Accidentally putting a loop in your loop

Joel Spolsky wrote a good article back in 2001 about knowing when the function you’re calling has linear complexity,¹ and not accidentally putting a loop in your loop,² getting quadratic complexity without realizing it. He was talking about C string algorithms like strlen and strcat, but it applies just as much to several Swift standard library functions.

When a function only has versions that take a sequence, like the seductively-useful contains, equal, min– and maxElement, it’s linear.³ Some depend on their input: countElements can be done in constant time if you give it a collection with a random-access index, but linear if not. Same with distance and advance index operations, which is why extending String to support random-access indexing using them is probably a bad idea. Be careful, not everything that could be optimized may have been. For example, ClosedInterval.contains is presumably O(1) but there doesn’t appear to be an optimized overload for the non-member contains, which only has versions that take a sequence.

The Swift team have helpfully put the complexity of certain functions in the documentation. Array’s reserveCapacity, insert, and replaceRange are O(N).

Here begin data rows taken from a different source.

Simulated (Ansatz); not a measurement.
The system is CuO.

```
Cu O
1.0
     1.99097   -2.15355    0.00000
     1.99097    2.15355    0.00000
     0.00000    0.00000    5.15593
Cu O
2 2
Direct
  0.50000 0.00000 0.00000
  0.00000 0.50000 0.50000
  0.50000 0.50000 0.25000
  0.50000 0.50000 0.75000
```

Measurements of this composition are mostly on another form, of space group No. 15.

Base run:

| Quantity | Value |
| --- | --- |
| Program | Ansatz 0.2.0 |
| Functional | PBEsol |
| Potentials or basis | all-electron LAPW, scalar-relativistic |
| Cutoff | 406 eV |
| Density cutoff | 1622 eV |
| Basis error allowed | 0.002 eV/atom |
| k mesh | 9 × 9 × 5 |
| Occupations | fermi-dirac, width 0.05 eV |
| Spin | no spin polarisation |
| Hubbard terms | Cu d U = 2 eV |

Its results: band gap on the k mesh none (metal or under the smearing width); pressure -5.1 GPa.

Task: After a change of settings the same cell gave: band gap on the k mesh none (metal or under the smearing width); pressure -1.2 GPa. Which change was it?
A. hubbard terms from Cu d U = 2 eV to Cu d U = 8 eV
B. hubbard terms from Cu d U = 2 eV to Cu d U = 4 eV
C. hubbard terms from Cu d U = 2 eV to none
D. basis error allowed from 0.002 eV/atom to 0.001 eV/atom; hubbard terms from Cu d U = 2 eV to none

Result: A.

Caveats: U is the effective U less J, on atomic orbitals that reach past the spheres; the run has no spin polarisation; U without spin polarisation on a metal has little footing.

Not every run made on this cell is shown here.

And so is… removeAtIndex. In a previous article, I mentioned the following code to remove all occurrences of a given value from an array has an efficiency problem:

func remove
    <C: RangeReplaceableCollectionType,
     E: Equatable
     where C.Generator.Element == E>
    (inout collection: C, value: E) {
        var idx = collection.startIndex
        while idx != collection.endIndex {
            if collection[idx] == value {
                collection.removeAtIndex(idx)
            }
            else {
                ++idx
            }
        }
}

The documentation for removeAtIndex says: ⁴

Remove and return the element at the given index. Worst case complexity:
O(N). Requires: index < count

That is, the worst-case time it takes to remove an element increases in linear proportion to the length of the collection. That's not surprising – if you remove an element of an array, you have to shuffle each element after it down one. The larger the collection the more things to shuffle. Maybe your element is near the end, maybe your collection is a linked list that can remove elements in O(1), maybe it’s magic and has all sorts of cool optimizations – hence O(N) is the worst case. But still, it’s probably not best to call it within another loop.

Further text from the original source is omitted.